Beautiful Python Visualizations: An Interview with Bryan Van de Ven, Bokeh Core Developer
Read this insightful interview with Bokeh's core developer, Bryan Van de Ven, and gain an understanding of what Bokeh is, when and why you should use it, and what makes Bryan a great fit for helming this project.
The core developer of Bokeh was kind enough to give us some of his time recently in order to shed some additional light on the project he helms for our readers. I won't spoil anything by shoehorning any summarized info here; instead, read on to get some insight into both Bokeh and Bryan Van de Ven.
You can find the Bokeh project here. Bryan's Twitter can be found here, and his LinkedIn is here.
Matthew Mayo: Hi Bryan. Thanks for taking some time to speak with KDnuggets. How about you start by introducing yourself to our audience.
Bryan Van de Ven: Sure, my name is Bryan Van de Ven. I currently work for Continuum Analytics, where I have been since it was founded in 2012. I am grateful for the opportunity it has provided to contribute to OSS projects such as Conda and Bokeh. There's a lot of (justified) talk about the "sustainability problem" in Open Source and I'd like to think we are helping to explore robust ways of providing tangible and meaningful support to OSS development.
I have read that, aside from Bokeh (which we will get to momentarily), you have previously worked on other data visualization projects, notably Chaco. What attracted you to this space?
As individuals we have our own ways of perceiving, organizing, and thinking about things. As long as I can recall, I've personally been a somewhat visually and spatially oriented person. When I am navigating somewhere, I have what I'd call a "Google Map in my head" and it was surprising for me to eventually learn that not everyone "sees" this kind of information in the same way I do. But as a result, for example, the best way for me to put different pieces of a complex system in relation to one another and understand those relations is often a simple notional drawing. Then I can think about the relations as a map, which comes more easily to me.

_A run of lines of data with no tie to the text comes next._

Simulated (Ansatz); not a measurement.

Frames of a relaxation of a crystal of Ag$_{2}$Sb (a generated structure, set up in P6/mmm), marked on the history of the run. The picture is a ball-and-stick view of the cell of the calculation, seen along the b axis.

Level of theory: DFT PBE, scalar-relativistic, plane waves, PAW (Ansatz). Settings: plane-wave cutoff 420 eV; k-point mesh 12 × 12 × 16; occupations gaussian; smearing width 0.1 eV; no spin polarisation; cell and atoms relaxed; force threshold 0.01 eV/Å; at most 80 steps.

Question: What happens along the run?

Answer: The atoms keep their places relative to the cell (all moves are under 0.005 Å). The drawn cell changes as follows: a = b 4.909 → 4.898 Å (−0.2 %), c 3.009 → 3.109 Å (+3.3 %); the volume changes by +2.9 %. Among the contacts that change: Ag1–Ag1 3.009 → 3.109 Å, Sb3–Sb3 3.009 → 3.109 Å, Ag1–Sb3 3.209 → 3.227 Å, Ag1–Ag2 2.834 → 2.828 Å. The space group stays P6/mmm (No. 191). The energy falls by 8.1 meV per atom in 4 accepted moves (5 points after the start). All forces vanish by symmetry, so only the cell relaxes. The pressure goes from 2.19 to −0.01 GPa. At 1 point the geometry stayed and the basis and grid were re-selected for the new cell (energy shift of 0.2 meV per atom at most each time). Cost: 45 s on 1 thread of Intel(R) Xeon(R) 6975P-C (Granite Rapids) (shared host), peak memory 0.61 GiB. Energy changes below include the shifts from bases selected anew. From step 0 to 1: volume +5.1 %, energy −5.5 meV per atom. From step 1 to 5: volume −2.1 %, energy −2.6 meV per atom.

So I think the pump was primed simply by virtue of this visually oriented thought process. I'm not sure if it's cause or effect (or both) but as a kid I loved playing with Logo and Fractint, and as an adult I ended up in professional roles that involved creating various kinds of quantitative visual displays. Somewhere along the way, some also folks introduced me to Tufte and Cleveland and Bertin and The Grammar of Graphics. All of that pretty much cemented my interest in developing effective visualization tools.
Let's talk about Bokeh. How about the one sentence description first?
How would you characterize Bokeh as it relates to other similar projects in the Python stack? For example, would it be correct to call Bokeh a replacement for Matplotlib? An upgrade? More comparable to Seaborn? Something different altogether?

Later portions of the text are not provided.